Trust Fund for Victims submits draft implementation plan for collective reparations to victims in the Lubanga case
In a landmark and unprecedented submission to the International Criminal Court (ICC), on November 3, 2015, the Board of Directors of the Trust Fund for Victims (TFV) filed the draft implementation plan for collective reparations to victims in the case against Mr Thomas Lubanga Dyilo.
The Trust Fund's draft implementation plan comes in response to the Judgement and Amended Order for Reparations issued against Mr Lubanga by the ICC Appeals Chamber on 3 March 2015. Mr Lubanga was convicted of conscription, enlistment, and the use of child soldiers under the age of 15 years in the Ituri district in the eastern Democratic Republic of the Congo (DRC) during 2002-2003.
The Trust Fund's plan is part of a first initiative to respond to the suffering of victims of atrocity crimes under the Rome Statute and in this case seeks to address the rightful needs of thousands of child soldiers who were trapped in the conflicts that plagued eastern DRC.

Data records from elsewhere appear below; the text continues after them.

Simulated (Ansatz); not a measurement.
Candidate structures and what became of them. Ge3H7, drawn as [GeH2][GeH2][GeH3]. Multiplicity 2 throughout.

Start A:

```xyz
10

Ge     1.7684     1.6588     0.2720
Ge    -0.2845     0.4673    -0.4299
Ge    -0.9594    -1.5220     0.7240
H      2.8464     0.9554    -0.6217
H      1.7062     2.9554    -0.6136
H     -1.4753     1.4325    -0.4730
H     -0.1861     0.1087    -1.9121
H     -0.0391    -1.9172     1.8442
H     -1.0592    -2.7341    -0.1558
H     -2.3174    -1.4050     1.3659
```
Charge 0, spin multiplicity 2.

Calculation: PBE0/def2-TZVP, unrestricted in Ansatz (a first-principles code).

Motoo Noguchi, Chair of the Trust Fund Board of Directors stated, "This submission is a milestone in the history of the Trust Fund and is especially so for the outgoing Board members. I am confident that it will contribute to the establishment of legally sound and operationally feasible mechanisms for reparations within the framework of the Rome Statute."
The TFV submission consists of two main parts: a legal filing and the draft implementation plan. The filing discusses the main legal and operational challenges related to the translation of the Appeal Chamber's judgement and reparations order into a draft plan to design and implement reparations awards to the victims.
The Trust Fund's draft implementation plan provides a detailed programmatic response, in the form of an integrated collective reparations award to be implemented over a three year period. The plan proposes to holistically address and rehabilitate the harm suffered by former child soldiers, as well as indirect victims of the crimes for which Mr Lubanga was convicted.
The Court declared that Mr Lubanga is liable for reparations but has yet to establish the amount of his liability. If the Court determines that Mr Lubanga is indigent for the purpose of reparations, the Trust Fund Board of Directors is prepared to complement €1 million to implement the draft reparations plan for victims in Ituri. In accordance with Trust Fund Regulation 56, this complement was devised in view of the scope and form of the draft implementation plan, the availability of TFV resources under its reparations reserve, in consideration of obligations under the Trust Fund assistance mandate, and taking into account ongoing legal proceedings that may give rise to additional reparation awards.
In developing and drafting the filing and draft implementation plan, the Trust Fund sought and obtained the support of a wide variety of actors. In May 2015, an international meeting of experts was convened in Belfast at the Ulster University, Transitional Justice Institute, to discuss and analyse the various legal and operational challenges of implementing Court-ordered collective reparations to victims in the Lubanga case. From May through July 2015, the Trust Fund conducted targeted consultation missions in Ituri, DRC, with a view to informing affected communities and potentially eligible victims about the Court's reparations order and to solicit their specific feedback concerning the appropriate modalities of reparations within the scope of the reparations order.
At the request of the Trust Fund, the Victims' Participation and Reparations Section of the ICC Registry conducted a victim mapping study in Ituri, which provided important information on the scope of victimisation and the location of potentially eligible victims. Other sections of the Registry provided support in the area of logistics, security, outreach, and external cooperation.
The Trust Fund Board of Directors convened meetings in March and July of 2015 to monitor progress and provide guidance to the Trust Fund Secretariat in the development of the filing and the draft implementation plan. The Executive Director Pieter de Baan said, "I am extremely proud of the tremendous effort of the Secretariat's staff in The Hague and in the field, under the leadership of the Senior Programme Officer Kristin Kalla and with essential contributions by Scott Bartell and Katharina Peschke, to develop an implementation plan for collective reparations to former child soldiers that holds the promise of real and meaningful redress for the harm that they have suffered. This is the first time that a practical step is taken in the direction of fulfilling the promise of reparative justice to victims under the Rome Statute. Once the plan is approved by the Court, the Trust Fund is fully committed to follow through on a successful implementation, in consultation and coordination with the victims themselves and with all others who have a stake in the successful delivery of these reparations."